If asked about their favorite artists, people familiar with contemporary Christian music would likely name artists such as Lauren Daigle, Hillsong or MercyMe. There is one individual though who has flown under the mainstream radar while leaving quite the mark on the industry, and he happens to be an Aggie.
Ross King, singer-songwriter and Class of 1994, traces his career back to his time as a student at the Home of the 12th Man.
Growing up in Bryan with two Aggie parents and the school in such close proximity, Texas A&M was a natural choice for King when it came to starting university. He enrolled in A&M as a political science major, intending to pursue law school after he graduated, but his music began to open doors he never saw coming.

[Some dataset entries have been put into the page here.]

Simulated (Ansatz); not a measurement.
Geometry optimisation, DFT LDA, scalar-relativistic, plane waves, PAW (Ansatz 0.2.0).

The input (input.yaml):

King’s parents had involved him in music at a young age, but it wasn’t until his college years that King picked up a guitar to facilitate his songwriting. This eventually led to him leading music for Breakaway Ministries, a Christian organization on campus with membership in the thousands. While he is not the organization’s first music leader — having followed one of Christian music’s most popular children, Chris Tomlin — King is often credited with being the first as he helped Breakaway establish its musical identity by recording songs for them among other production aspects.
Still, music was just a hobby for King until the spring of 1995 he was noticed at one of his other music gigs by Caedmon’s Call, a Christian music sensation at the time. They offered King the opportunity to open a concert for them, and from there, his music career began to roll. When most seniors would be looking for jobs before graduation, King was landing more gigs and music work until it reached the point where he could sustain a living from it, and he hasn’t stopped since.
Not wanting to be apart from his family as much as a life of touring would require, King found other means to put his music to work in providing for himself. While he does play shows, King works for Centricity Music, the same record label home to Lauren Daigle. Ross also writes music for more prominent artists to take to the bigger stages of Christian music and occasionally provides songwriting workshops and music production for budding artists.
When it comes to his own music, King said he prefers to discuss the topics “in the spaces between” what is already being said by more widely known musicians. Drawing from personal experience and what he sees in the world, he writes on themes such as anxiety and depression in his song “The Things That I’m Afraid Of,” or anger and weariness in “Good Company.” Recognizing that struggle is a large part of life, King said he wants people to know there are artists like him out there who are asking hard questions and talking about the struggles of life.
Just recently, King released his single “All My Heroes Are Underdogs.” Although he started writing it nearly a decade ago, King said he never felt like the song was finished. It wasn’t until 2020 with the surge in conflict around racial justice with the deaths of George Floyd, Breonna Taylor and countless others that the final pieces of the song began to develop. Having two biracial, teenage sons asking questions he couldn’t answer, King felt called to take a “deep-dive” into America’s history of racial injustice and came to realize, despite what he had first believed, he wasn’t the underdog he thought he was. He took time to reflect, considering his position in relation to those less privileged and asked himself what he eventually wrote in his song: Has he “ever been a villain in their story?” This is among the real questions and reflections that King sings of.
With so much contemporary music, religious or not, suffering from superficiality, King’s work is a much-needed voice to help people young and old contend with the deeper waters of life. Whether one is hurting, questioning their world or simply curious, Ross King might have just the song to help.
King’s next album, which he says will bring more songs like “All My Heroes Are Underdogs,” is set to be released in early May.